ABOUT

This is a corpus of manually annotated tweets for the emotion detection task (using Plutchik’s eight basic emotions) produced as a result of my master thesis and published as a paper.

CORPUS FORMAT

Corpus consists of {tweet_id: label} pairs.

Tweet_id is an original id of the tweet from Twitter. We can provide only id-s due to Twitter’s policy, however the way how to get the texts of the tweets will be explained below.

Each label represents the emotions in a tweet in form of 8-dimensional vector for 8 emotion types. Each value in a vector is a float number between 0 and 3 representing the presence and intensity of each emotion, where 0 is «absent» and 3 is a «maximum intensity». The emotions in the vector are located in the following order: anger, disgust, fear, joy, sadness, surprise, anticipation, trust.

CORPUS RETRIEVAL

The labeled_tweets.txt file contains the corpus in human-readable form.

The labeled_tweets_dump.txt file contains the corpus in computer readable form. In order to access it, run the following python code:

import pickle

labeled_tweets = pickle.load(open('labeled_tweets_dump.txt', 'rb'))
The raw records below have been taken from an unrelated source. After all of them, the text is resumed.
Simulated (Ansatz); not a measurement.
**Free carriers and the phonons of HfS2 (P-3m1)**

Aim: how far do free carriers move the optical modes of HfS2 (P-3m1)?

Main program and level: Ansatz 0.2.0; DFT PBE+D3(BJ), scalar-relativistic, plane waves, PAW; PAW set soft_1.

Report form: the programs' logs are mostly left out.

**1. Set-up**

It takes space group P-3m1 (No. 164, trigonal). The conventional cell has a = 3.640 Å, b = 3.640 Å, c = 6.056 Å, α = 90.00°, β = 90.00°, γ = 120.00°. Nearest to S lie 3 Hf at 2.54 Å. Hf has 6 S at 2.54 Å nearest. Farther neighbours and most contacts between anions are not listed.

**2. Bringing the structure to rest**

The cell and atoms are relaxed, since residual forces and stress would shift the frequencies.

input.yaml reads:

for key in labeled_tweets:
	tweet_id = key
	tweet_label = labeled_tweets[key]
	print(tweet_id, tweet_label)
	

To get the text of the tweet using its id:

  • install tweepy, create an app and get your credentials
  • use following code:
#set up tweepy

import tweepy

CONSUMER_KEY = #your credentials
CONSUMER_SECRET = #your credentials
ACCESS_TOKEN = #your credentials
ACCESS_TOKEN_SECRET = #your credentials

auth = tweepy.OAuthHandler(CONSUMER_KEY, CONSUMER_SECRET)
auth.set_access_token(ACCESS_TOKEN, ACCESS_TOKEN_SECRET)
api = tweepy.API(auth)

#get the texts

for key in labeled_tweets:
	try:
		tweet_id = key
		tweet = api.get_status(tweet_id)
		print(tweet.text)       
	except:
		print("this tweet does not exist anymore")

CITATION

Please, feel free to use the following BibTex citation if you shall use the corpus for publication purposes:

@article{rakhmetullina2018distant,
  title={Distant Supervision for Emotion Classification Task using emoji2emotion},
  author={Rakhmetullina, Aisulu and Trautmann, Dietrich and Groh, Georg},
  url={CEUR-WS.org/Vol-2130/paper6.pdf},
  year={2018}
}